After the dominant models of art-as-text in the 1970s and art-as-simulacrum in the 1980s, Hal Foster argues that in the 1990s, we are now witness to a “return to the real” – to art and theory that seek to be grounded in bodies and sites, identities and communities. Foster’s concise analysis of art practices over the past three decades traces important models at work in art and theory, with special attention to the controversial connections between the two during this period. It also focuses on the relation between prewar and postwar avant-gardes: how does the return of a past practice affect the development of a present one?

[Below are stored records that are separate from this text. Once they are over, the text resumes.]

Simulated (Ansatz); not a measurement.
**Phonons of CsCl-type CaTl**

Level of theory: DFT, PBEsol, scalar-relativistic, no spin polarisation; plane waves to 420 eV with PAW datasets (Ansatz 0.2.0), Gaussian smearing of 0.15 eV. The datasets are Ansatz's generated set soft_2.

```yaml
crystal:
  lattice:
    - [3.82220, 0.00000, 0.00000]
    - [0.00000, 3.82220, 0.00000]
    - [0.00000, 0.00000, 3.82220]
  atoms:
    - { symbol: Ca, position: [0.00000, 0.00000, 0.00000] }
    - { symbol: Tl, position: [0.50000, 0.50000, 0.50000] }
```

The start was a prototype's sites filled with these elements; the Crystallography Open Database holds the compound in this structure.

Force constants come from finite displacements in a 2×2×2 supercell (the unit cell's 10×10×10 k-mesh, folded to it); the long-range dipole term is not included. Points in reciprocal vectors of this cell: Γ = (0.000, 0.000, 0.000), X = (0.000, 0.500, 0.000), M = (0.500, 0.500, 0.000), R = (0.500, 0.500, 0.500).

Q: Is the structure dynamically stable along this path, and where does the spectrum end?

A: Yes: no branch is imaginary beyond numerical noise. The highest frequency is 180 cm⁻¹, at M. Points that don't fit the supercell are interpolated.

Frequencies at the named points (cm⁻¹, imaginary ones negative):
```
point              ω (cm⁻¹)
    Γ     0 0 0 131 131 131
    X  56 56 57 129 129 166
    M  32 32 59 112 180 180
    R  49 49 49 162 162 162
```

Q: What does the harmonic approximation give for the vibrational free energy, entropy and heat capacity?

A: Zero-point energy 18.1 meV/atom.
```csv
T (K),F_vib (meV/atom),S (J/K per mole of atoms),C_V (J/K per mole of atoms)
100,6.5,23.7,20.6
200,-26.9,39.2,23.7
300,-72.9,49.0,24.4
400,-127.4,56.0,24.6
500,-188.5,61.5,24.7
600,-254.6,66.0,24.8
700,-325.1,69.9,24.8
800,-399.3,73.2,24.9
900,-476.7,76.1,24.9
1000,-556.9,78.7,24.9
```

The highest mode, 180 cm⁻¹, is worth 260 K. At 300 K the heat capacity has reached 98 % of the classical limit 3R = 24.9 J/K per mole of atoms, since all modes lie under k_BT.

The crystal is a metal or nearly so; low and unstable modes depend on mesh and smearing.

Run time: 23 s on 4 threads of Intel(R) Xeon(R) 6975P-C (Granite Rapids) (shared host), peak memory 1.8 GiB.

The result is a genealogy of art and theory from minimalism and pop to the present. Chapters can be read independently, although Foster interrelates practices of sometimes disparate time periods and methodologies. Foster disputes the common assumption that contemporary art is only redundant, belated or condemned to pastiche. On the contrary, he suggests that the avant-garde always returns to us “from the future”, repositioned by innovative practice in the present. And he poses this retroactive mode of art and theory against the reactionary undoing of progressive culture that is so pervasive today. If “The Return of the Real” begins with a narrative of the historical avant-garde, it concludes with a reading of our contemporary situation – and what it portends for future practices of art and theory, culture and politics

“The Return of the Real” is one of the most cogent and theoretically self-aware readings of contemprary art I have seen.”